6th FICCI Global Skills Summit, Delhi – 2013: Reflections (Part I)

I am, as part of this series, going to write about key highlights of the 6th FICCI (Federation of Indian Chamber of Commerce and Industry) Global Skills Summit concluded in Delhi on 6th September 2013. I hoping to share my own views and reflections, in relation to the ideas shared and presented as part of this summit.

 I have been associated with the Vocational Education and Skills Development space for over a decade and have seen this space evolve in the Indian context across its various dimensions. Over the years I have been involved in various aspects of it as a student, practitioner, consultant, etc. I have been part of national and international interventions and organisations from where I have gained understanding and perspectives, working in micro and macro contexts with related aims and objectives. I find such events quite useful from the perspective of not only catching up with happenings and people in the sector, but also as it gives me time and opportunity to reflect in a very focused manner on the subject. I hope you will read this and find matters to reflect upon and hopefully get some insight which will be of use.

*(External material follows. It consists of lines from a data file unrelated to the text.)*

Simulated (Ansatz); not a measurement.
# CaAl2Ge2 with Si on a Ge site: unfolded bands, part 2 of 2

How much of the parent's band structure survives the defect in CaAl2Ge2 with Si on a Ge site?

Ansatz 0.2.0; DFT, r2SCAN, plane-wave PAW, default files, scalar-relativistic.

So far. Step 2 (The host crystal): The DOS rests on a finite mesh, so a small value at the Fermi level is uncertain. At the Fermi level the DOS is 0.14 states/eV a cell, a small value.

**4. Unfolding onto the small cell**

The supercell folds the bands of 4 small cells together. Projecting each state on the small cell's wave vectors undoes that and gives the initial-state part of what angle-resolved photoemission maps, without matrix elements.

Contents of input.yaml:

Call for setting up ‘Centres of Excellence’ with international assistance
 The theme of the Skills Summit was ‘Industry Leads’ and the featured International Partner was the country of New Zealand. The summit inauguration was presided upon by the Minister of HRD Dr. Pallam Raju and the High Commissioner Jan Henderson. As part of the opening session a suggestion by the CEO and MD, Larsen & Toubro Ltd. Mr. K. Venkataraman was to set up  Centres of Excellence with the help of international partners. Mr. Venkataraman who paid homage to the founders of L&T and the global standards which were laid within the foundations of the company, was clearly convinced with the need to bring learning and skills development to the centre stage of institutional endeavours.
 The request for Internationally collaborated Centres of Excellence for me while was a gesture in the spirit of openness and partnership which acknowledges the progress made in the developed world, it is also a resigned view of the lack of ability of citizens, organisations and government of this country to create something benchmarked of global excellence. If it is indeed true then it is sad that despite the accelerated development and multi-national companies within this country we still cannot find a way to create and sustain Centres of Excellence that can be benchmarked to international standards. The reality of the matter is that despite having depth of talent, the passion and capability to deliver excellence we are unable to provide opportunities and conditions conducive to the manifestation of it.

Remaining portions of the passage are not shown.